Emilee is a CNIB ambassador and works at Lake Joe, a CNIB camp for people living with sight loss.

“We want people to stay true to themselves and embrace who they are,” Emilee says, explaining why they chose the name Tru Faces.

Tru Faces is growing as a brand and community. Emilee and Hannah also have a YouTube page (YouTube link here), which hit a milestone of 100 subscribers in mid-July 2019. They share videos which include their shopping trips or book reviews, a rant about the annoyances of living with sight loss, and promotion for Deafblind Awareness Month.

The pair usually films using an iPad and Emilee uses a program called Splice to edit the footage. The inspiration and tech know-how came easily, Emilee says, given that they love using social media and following other YouTubers.

Emilee and Hannah consider Tru Faces a campaign and haven’t monetized it up until now. They give presentations (at their former elementary school or summer camps, for instance) but generally do that for free. However, their most recent project is selling t-shirts. The t-shirts say “Tru Faces” and have the word disability printed on the front with “dis” crossed out. On the back, symbols of different disabilities are shown.

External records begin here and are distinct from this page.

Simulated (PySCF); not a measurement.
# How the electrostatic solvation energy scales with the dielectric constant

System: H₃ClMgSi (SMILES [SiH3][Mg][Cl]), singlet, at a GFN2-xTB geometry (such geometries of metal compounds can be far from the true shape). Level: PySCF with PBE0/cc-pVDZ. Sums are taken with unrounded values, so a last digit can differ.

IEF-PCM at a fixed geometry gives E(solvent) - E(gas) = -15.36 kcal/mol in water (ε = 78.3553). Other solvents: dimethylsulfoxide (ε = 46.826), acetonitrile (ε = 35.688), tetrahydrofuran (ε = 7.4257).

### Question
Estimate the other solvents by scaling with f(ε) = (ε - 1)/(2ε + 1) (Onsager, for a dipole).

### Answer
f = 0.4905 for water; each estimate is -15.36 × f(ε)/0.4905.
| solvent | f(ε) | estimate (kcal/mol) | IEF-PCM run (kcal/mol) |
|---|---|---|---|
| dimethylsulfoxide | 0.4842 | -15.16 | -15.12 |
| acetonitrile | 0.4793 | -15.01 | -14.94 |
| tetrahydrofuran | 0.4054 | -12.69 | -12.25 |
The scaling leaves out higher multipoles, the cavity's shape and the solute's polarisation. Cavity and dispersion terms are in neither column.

“We both had a disability of some kind and lived in the same household. We had support from each other,” Hannah says. “When we got connected to the blind and low vision community, it strengthened that support even more.”

Right now, the two ladies don’t know what Tru Faces could look like five years later, and that’s okay; they’re busy changing society’s perception of disability for the better. They run goal ball at school, which is an accessible sport; they ran a booth for White Cane Week at school and they’re even planning to design a website.

Emilee and Hannah are building doors where barriers used to be.